Paula, Pamela, and Britney

The 1990s gave us many cultural icons, but I doubt we remember them all for the right reasons. Women have been hounded and misrepresented by the people in the media for as long as anyone can remember. Those responsible will tell you that is what sells the papers and what people want. But sensationalism often supersedes the truth and destroys people’s careers and lives. Still, they carry on. Seeing the trajectory of social media, I don’t think it will ever change.

But at least now, people are willing to consider the other side of the story.
The 2020 documentary Framing Britney Spears (⭐️⭐️⭐️)  highlighted one of the music’s biggest superstar’s struggles with abuse by journalists and later under a court-sanctioned conservatorship. Earlier this year, Pamela, A Love Story (⭐️⭐️⭐️)  came out on Netflix, probably the first humanising portrait of the biggest TV star of the 1990s. Anderson, an actor and activist, addresses the sex tape scandal and opens up about how she dealt with constant insults and mockery. I hope the documentary and the new autobiography Love, Pamela released around the same time, will give Anderson a start to a new happier chapter she deserves.

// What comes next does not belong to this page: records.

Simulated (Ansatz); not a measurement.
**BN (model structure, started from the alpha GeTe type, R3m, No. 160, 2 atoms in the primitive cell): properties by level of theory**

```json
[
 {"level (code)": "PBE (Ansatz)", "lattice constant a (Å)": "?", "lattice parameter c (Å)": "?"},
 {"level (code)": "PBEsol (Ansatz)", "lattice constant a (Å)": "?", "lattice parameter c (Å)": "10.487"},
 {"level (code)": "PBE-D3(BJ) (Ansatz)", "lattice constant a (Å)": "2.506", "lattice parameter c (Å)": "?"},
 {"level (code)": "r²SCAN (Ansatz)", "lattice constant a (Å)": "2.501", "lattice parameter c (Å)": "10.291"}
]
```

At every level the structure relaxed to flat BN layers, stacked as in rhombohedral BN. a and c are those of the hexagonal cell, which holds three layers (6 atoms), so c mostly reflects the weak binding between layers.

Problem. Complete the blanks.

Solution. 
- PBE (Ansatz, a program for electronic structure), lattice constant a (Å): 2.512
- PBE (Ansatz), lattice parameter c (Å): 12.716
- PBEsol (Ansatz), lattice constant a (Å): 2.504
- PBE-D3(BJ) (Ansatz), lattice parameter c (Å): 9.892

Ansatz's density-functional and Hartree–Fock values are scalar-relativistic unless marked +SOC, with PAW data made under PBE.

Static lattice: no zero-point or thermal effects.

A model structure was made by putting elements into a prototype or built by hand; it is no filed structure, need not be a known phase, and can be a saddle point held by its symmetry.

Only last week, Channel 4 brought us Paula (⭐️⭐️⭐️⭐️), a two-part documentary special celebrating the magnificent talent and bigger-than-life British TV personality Paula Yates. But as Pamela and Britney, this celebration can’t be done without mentioning the unforgiving treatment she received from journalists, which led to a tragic end. She started her career in the 1980s and quickly made her mark as a columnist and a presenter using her intelligence, humour and wit. Sadly, the world couldn’t handle her flirtatious and unapologetic nature for too long, quickly reducing her to abusive tabloid headlines. Her private life became journalists’ primary focus, and Yates quickly became ‘next to Princess Diana, the most famous female in England’ not for who she was but for who she slept or was with. Most people I spoke to remember Paula Yates as a girlfriend and wife of Bob Geldof and later a partner to Michael Hutchence, the late frontman of INXS. I had just heard of Paula Yates last week, but her story deeply touched me.

The documentary invites friends and social commentators, including Belinda Bewin, Nicky Clarke, Robbie Williams, and Grace Denttries, to correct the so terribly distorted image journalists created during her life. Together with interviews, Yates recorded with a former editor of the Sunday Express and OK! Magazine, Martin Townsend, a picture of an undeniably talented woman who was one of a kind emerges. Seeing merely clips from her broadcasting career, the doc offers, it is impossible to disagree with the commentators. There was no one like her before or after in journalism or on TV. Despite that, even after her death, the cruelty and insults continued. Her life was either brought down to flops and failures or, in the best cases, she was partially held responsible for the misogynist treatment she received. One female writer in The Guardian summarises: ‘She was bright, she was witty, she was warm, she was a television natural – she could have exploited these talents very differently. Instead, she packaged herself as that male fantasy, the rock chick who loved it. In truth, what she cultivated was a peculiarly British dated chauvinist image: the blonde bimbo with breasts who acts dead saucy; a junior Barbara Windsor.’ If that’s not victim blaming, I do not know what is?!

I believe it is essential to stop referring to elusive media that destroys people’s lives. These are journalists behind those headlines and readers who want them. It is also not only women that are the victims. But in journalism, where sexism and misogyny persist, women are just an easier target for ridicule and public scrutiny, which leads to abuse.